2. Cohabitating couples are more likely to contracept

Cohabitating couples most likely do not want to have children—at least not yet—so they contracept.

woman taking pill from packet

This affront to God also has far-reaching consequences on the woman’s body and on the relationship itself. Imagine what happens if the woman forgets to take the pill. Or maybe she doesn’t want to put chemicals in her body. Will the man be “responsible” and use a condom every time? What happens when an unintended pregnancy happens? Will they welcome this child, or will they abort because a baby is inconvenient? Do you want to be in a relationship with someone who would kill your child because he’s not part of “a plan”?

In a marriage, however, where the sexual act is both unitive and procreative—and where the couple does not contracept—people need not have this worry. They are open to life, or they space children naturally.  “Couples who practice Natural Family Planning have a divorce rate of about 5%, markedly lower than the 50% divorce rate of couples who utilize contraception.”

Why is this so? Because these couples see all life as a gift. Indeed, they see each other as a gift. And when you treat your spouse and children as gifts, you are much less likely to hurt them.


Other Problems with Cohabitation



1. It’s easier to walk away from cohabitation

Just think about the difference in mentality of two people who are simply living together; instead of a lifetime commitment, cohabitation is meant as a trial, “to see how things work out.” Yet marriage is a vow to stay together during sickness and health and for better or for worse.

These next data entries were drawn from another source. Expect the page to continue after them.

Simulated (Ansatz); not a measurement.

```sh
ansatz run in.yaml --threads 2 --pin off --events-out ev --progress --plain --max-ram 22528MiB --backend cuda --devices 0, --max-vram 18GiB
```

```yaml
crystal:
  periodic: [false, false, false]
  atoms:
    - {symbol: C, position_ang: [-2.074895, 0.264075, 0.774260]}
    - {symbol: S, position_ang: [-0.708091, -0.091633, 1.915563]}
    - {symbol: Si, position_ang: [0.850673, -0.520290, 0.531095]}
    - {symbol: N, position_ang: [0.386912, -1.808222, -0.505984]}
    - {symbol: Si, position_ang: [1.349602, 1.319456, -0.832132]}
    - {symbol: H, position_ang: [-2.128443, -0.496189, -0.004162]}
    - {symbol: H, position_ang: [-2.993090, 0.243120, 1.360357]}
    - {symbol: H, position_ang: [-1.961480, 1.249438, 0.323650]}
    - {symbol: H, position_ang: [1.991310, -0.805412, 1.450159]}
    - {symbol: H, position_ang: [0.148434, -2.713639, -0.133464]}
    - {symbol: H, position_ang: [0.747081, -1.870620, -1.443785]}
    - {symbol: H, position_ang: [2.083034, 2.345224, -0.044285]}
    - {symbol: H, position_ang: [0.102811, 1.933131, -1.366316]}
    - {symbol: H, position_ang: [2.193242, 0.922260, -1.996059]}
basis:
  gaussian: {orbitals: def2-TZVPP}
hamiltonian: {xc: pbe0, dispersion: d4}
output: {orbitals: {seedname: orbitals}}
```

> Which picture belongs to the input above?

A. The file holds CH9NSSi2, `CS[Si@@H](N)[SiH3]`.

In the Catholic Church, this bond is unbreakable and endowed with sacramental graces for this lifetime journey together.  But in cohabitation, when things become difficult—and they will—one or both will simply walk away, knowing they don’t have to split finances, divide property, or go through a lengthy court battle. There is, however, still emotional trauma of dealing with rejection since there is no “till death do us part.”


2. Cohabitation devalues you as a person

Again as Catholics, we know marriage is not something we should take lightly.

Not only is marriage a vocation, but it is a sacrament—a sacred bond. This bond is not just between two people, but one that involves Christ as well. His involvement gives us the grace we need to help sustain the marriage. Cohabitating couples do not have this grace to sustain them because they have not taken a vow.

So, you have to ask yourself, Is the kind of person I want to be with someone who is just trying me out? Human beings aren’t used cars, leather jackets, or a new pair of ski boots. We shouldn’t try each other out by living together to see if we fit. When we do that, we devalue ourselves and the other person, and we place them in a category of things we can dispose of if we get tired of them or if things get difficult. Saying you want to just live with someone is like saying, “I like you, but you’re not worth me investing all of me in you right now.”

You deserve more than that. As children of God, we all do.

That is why the Catholic Church has such strong opposition to couples who live together outside of marriage and why the Church advocates chastity until marriage. When you give yourself fully to someone in the sexual act (as cohabitating couples do), you give him or her the gift of yourself. That gift is not something to be used, tried out, and discarded. It is to be cherished.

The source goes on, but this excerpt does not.